Best New Restaurants 2015: No. 5 - Reeds American Table
Editor's note: Reeds American Table has closed.
Opening a restaurant isn’t easy. Each year, hundreds give it a shot – and not everyone succeeds. Some, however, aren’t just surviving; they’re killing it. In the last year, we ate our way through newly opened restaurants from Alton to Ballwin, compiling a list of places that serve the food and drinks we can’t get out of our heads. They bring something different and exciting to the scene – and they do it damn well. While technical excellence was a must, the service and ambiance also had to win us over. Office debates nearly came to fisticuffs, but at last we agreed on St. Louis’ 11 best new restaurants of 2015. Clear your schedule and book your reservations; you’ve got a lot of eating to do.

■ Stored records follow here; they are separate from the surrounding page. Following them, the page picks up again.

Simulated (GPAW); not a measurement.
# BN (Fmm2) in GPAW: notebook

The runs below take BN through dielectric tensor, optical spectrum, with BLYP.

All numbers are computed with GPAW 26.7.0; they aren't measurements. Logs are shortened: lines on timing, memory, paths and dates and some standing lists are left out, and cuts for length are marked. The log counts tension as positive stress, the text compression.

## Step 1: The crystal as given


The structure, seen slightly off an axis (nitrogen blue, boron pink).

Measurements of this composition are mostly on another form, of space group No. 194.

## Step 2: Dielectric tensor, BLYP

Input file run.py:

Unfold the menu at Reeds American Table, and you see names before you see dishes. These are the people chef-owner Matthew Daughaday wants you to know before digging in – the ones who braise that succulent beef cheek, concoct house tinctures and know exactly how long the kitchen worked to perfect the lamb sugo.
Traditional restaurants operate under a relatively strict hierarchy: An executive chef directs a staff that operates in descending order from sous chef on down to line cook and dishwasher. The bar may have some interaction with the kitchen, but not much. Servers live at the front of the house, balancing trays and scribbling orders. It’s a time-honored method that’s produced top-notch results – but Daughaday is doing things a bit differently.
The former executive chef of Taste announced he was leaving the swanky CWE cocktail bar last December. Public anticipation built over the following months as Daughaday assembled a crack team to aid his first solo enterprise: sommelier Andrey Ivanov as beverage director, Summer Wright as executive pastry chef, Nicki Ball as general manager and Andrew Moore as office manager.
“We all try to be people who are very open about the learning process,” Daughaday said. “(We’re) creating a mentoring environment where you’re teaching people things and pushing them to be better, but not in an overbearing, demanding (manner).” The result is a delightfully collaborative and approachable menu, resulting in dishes like the decadent chicken potpie and silky panna cotta. Pastry chefs craft syrups and tonics for the bar team. Extensive beer and wine lists include charts, maps and graphs; the house coffee program details brewing methods.
Most important, Daughday said, is that everyone from the executive sous chef to the busser to the bartender feels a sense of ownership. “I always use the analogy of a baseball team,” he said. “Everybody has their positions and the expectation is that you play your position, but we all know that it supports the greater goal.”